The real tragedy in Zabul yesterday wasn’t just the death of Anne Smedinghoff.
Nor is it the deaths of the other Americans and the Afghan doctor killed in the same blast that took her life.
Those deaths are the terrible price too often paid by those who choose to put themselves in harm’s way. It’s a price those they leave behind must bear in the aftermath of a day like this. But that’s not the most tragic part of all.
The real tragedy is that it’s 2013, and we’re still doing book drops.
Anne Smedinghoff was in Qalat escorting Afghan journalists to watch US hand over books to boy’s school, State Dept official tells me
— Nick Schifrin (@nickschifrin) April 7, 2013
That after 12 years of American involvement in Afghanistan, we still don’t trust the Afghans to get the story “right.”
While Smedinghoff’s death is tragic, what’s more tragic is why she was in Qalat at all. She died on a mission meant to prop up the American people in the eyes of a country that doesn’t want us here anymore. Or at least prove to the American people that we are still doing G. W.’s good work, since the Afghan people aren’t buying it. From Karzai down to the “average” Afghan (who, not being as rich as a Karzai, only has the one name), the Afghan people have grown disillusioned as the early years of hope gave way to the understanding that the Americans were here to back a rogue’s gallery of war criminals and thugs, because, well, freedom. We were supposed to be different. To be better. But instead, we’ve replaced the old meritocracy with a new one, one that’s full of a lot of bad men.
And those bad men make it almost impossible to ensure that government functions like education will continue in places like Zabul. That the $6 million Sheik Mati School and its 240 students will be around once the Americans leave post-2014. True, we’re not leaving completely, but PRT Zabul, which has been largely responsible for the school from the beginning, certainly won’t be there anymore.
Smedinghoff was yet another casualty in the perception war, part of the “messaging” process, her role to ensure that the Afghans got the story that US Embassy Public Affairs needed them to get. That’s not cynicism, but a gross acknowledgment of the pragmatism that drives these kinds of photo ops. From what I can gather from those that have mourned her loss, this was someone who genuinely wanted to make a difference. Someone who wanted to see the Afghanistan outside the Embassy walls. But her mission there was in support of larger objectives well beyond her control.
Rather than ensuring that education officials in Zabul had the tools they needed to succeed, what happened instead was boilerplate Public Affairs/Public Diplomacy: get the press to the event, get the right pictures of the right kids and maybe get them saying the right things, then get the message out. In this case, the message is that the American people care deeply about the future of education for the Afghan people. It’s 2013: if we’re still having to hand out books for the photo op, we’re doing it wrong.

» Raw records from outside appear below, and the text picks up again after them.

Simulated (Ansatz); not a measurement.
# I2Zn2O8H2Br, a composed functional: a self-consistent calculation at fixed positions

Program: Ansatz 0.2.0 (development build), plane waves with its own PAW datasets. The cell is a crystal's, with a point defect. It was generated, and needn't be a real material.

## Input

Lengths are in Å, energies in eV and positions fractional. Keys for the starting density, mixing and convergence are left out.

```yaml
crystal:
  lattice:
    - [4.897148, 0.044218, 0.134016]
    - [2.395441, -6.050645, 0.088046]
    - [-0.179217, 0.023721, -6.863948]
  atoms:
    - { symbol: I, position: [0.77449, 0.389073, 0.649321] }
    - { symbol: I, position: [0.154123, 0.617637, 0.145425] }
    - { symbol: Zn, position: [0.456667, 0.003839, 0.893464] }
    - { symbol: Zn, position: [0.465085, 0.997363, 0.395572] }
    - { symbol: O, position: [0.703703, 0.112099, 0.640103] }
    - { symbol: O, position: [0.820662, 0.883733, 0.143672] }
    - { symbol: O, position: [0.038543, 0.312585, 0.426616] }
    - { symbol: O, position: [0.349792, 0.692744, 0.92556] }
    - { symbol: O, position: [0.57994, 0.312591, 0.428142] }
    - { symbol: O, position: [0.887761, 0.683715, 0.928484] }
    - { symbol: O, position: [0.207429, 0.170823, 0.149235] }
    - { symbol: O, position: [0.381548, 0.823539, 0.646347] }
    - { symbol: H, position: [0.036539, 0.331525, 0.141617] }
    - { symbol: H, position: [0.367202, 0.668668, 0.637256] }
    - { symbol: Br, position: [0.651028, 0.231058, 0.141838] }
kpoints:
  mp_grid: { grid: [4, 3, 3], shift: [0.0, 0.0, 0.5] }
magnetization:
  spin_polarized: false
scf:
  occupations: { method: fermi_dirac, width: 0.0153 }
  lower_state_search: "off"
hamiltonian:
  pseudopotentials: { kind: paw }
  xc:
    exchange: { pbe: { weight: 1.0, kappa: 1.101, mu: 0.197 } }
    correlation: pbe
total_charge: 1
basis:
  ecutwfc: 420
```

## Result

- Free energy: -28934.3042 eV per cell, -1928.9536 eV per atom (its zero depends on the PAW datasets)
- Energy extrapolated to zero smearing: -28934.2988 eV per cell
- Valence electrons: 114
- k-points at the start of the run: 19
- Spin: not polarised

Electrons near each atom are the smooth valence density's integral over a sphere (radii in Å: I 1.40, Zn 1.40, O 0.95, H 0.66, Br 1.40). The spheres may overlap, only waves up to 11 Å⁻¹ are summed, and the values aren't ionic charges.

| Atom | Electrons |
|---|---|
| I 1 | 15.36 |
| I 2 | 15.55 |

What should have happened instead? The PRT learns through its regular Key Leader Engagements (what humans call “meetings”) with Afghan government officials that there’s a need for books at Sheik Matil. The PRT then walks those same officials at the provincial level through the process for requesting those books. At some point they coordinate with counterpart mentors at the Ministry of Education, who walk their Afghan colleagues through the process of getting those books down to Zabul. And, at the end of the day (or years, more likely), Sheik Matil not only has books, but the process for getting those books is now part of a standardized practice that the Ministry of Education can then duplicate in other places.
Instead, because PRTs are only staffed in nine-month rotations, what happens is a flurry of book drives, donations from people at home, and a whole lot of Whites in Shining armour who get to feel like they helped an Afghan kid. Which, they do. For however long those books last, and the PRT goes away for good. Then who’s going to get them books?
It’s 2013: America’s legacy here post-2001 has already been written. There’s nothing a book drop can do to change that. Nothing we can do to rewrite the painful story the American involvement in Afghanistan. And now, there’s nothing we can do to bring Anne Smedinghoff back.